Thursday, March 4, 2010

Diaspora Involvement In Peacebuilding

Africom just recently posted an article about the influence of the civil rights movement to it's blog. I asked myself the obvious question? Why would they post such a piece on diversity to their website? Is it because so many American soldiers are African Americans? Is it because General Ward is African American? Is it because American soldiers in Stuttgart are immigrants? I don't think so. The reason has to do with the increased interest in policy making circles concerning the role diaspora can play in peacefull and democratic development both at home and abroad.

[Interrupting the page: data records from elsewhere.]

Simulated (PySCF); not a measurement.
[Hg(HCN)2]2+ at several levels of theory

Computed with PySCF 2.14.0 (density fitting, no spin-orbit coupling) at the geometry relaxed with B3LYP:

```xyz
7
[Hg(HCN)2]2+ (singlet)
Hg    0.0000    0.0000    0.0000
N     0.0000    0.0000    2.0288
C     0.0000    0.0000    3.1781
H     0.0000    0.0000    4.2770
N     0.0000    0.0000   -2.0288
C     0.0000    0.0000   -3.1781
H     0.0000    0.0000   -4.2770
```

Let me give you two examples. Alex Engwete, a great blog by the way, writes:
"An interface between the Congolese diaspora and American and world policymakers will be facilitated by the United States Institute of Peace (USIP) at their headquarters in Washington DC this March 18"
. Another example I recently discovered is the initiative UgandansAbroad by Rebecca Harshbarger, a former student of the father of all bloggers Jeff Jarvis, focusing on serving the Ugandan diaspora in the US and the UK.

Having followed the political developments in Congo and Rwanda closely i have seen diaspora bloggers from all across Africa popping up to give their two cents on developments in the Great Lakes Region. Today for instance a Congolese (former French colony bloggers seem to love Kagame) blogger gave his view on Rwanda's President: "a man of steel on which Africans should put their bets", similar tothe view of Bruno Ben Moubamba opposition politician from Gabon.

I also discovered postcard junky, who is very well informed on what is going down in Kigali, Bujumburu (the beach), Goma and probably Lububumbashi and all. Make sure you follow him. Another diaspora blogger you shouldn't miss is Rwanda info where innocent nsengiyumva clears up some inconsistencies in Andrew Mwenda's assertions.

All this illustrates diaspora engagement through new media is deepening, and this is just the beginning.